4.11 OPTION VESTING. Unless otherwise approved by the Board of
Directors (including the representatives of the Investors), all stock options
and other stock equivalents issued after the date of this Agreement to
employees, directors, consultants and other service providers shall be subject
to vesting that is no less favorable to the Company than as follows: (i)

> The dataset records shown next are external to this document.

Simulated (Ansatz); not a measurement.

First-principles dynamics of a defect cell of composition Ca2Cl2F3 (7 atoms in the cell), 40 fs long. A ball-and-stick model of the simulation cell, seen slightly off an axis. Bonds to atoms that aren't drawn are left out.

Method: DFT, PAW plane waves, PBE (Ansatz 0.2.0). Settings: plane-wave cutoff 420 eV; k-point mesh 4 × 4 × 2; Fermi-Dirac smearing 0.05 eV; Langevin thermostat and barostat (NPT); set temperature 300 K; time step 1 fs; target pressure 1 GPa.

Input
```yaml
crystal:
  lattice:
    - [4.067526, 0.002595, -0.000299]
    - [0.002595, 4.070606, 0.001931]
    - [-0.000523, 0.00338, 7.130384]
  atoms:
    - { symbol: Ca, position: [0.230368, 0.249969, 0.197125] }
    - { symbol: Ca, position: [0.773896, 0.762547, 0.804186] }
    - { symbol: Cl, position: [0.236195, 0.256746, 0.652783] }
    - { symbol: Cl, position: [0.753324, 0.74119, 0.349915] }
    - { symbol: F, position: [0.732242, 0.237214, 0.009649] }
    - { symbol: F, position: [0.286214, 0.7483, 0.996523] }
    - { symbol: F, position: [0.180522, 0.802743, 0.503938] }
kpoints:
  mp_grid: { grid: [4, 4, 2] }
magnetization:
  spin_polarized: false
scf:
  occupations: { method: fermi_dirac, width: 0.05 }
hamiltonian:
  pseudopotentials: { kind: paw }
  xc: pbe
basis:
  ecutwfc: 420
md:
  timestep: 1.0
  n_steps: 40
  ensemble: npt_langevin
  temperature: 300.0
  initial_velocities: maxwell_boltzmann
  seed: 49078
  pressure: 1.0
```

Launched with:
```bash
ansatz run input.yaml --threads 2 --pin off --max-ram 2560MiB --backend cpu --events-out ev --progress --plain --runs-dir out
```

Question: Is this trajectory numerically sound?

twenty-five percent (25%) of such stock shall vest at the end of the first
twelve (12) months following such person's services commencement date with the
Company and (ii) seventy-five percent (75%) of such stock shall vest monthly
thereafter over thirty-six (36) months.
4.12 REDEMPTION. In the event the Company shall redeem or
otherwise purchase any shares of the Series A Stock, then the other holders of
Preferred Stock will have the right to participate in any such redemption or
purchase on a pro rata basis, subject to the same terms and conditions as the
shares of Series A Stock.
4.13 TERMINATION OF COVENANTS. All covenants of the Company
contained in Section 4 of this Agreement shall expire and terminate as to each
Investor on the effective date of the registration statement pertaining to the
Initial Offering.
5. PREEMPTIVE RIGHTS
5.1 SUBSEQUENT OFFERINGS. Each Investor shall have a preemptive
right to purchase up to its pro rata share of all Equity Securities that the
Company may, from time to time, propose to sell and issue after the date of this
Agreement, other than the Equity Securities excluded by Section 5.6 hereof. Each
Investor's pro rata share is equal to the ratio of (A) the number of shares of
the Company's Common Stock (including all shares of Common Stock issued or
issuable upon conversion of the Shares) of which such Investor is deemed to be a
holder immediately prior to the issuance of such Equity Securities to (B) the
total number of shares of the Company's outstanding Common Stock on a
fully-diluted basis (including all shares of Common Stock issued or issuable
upon the exercise of outstanding options, warrants or convertible securities)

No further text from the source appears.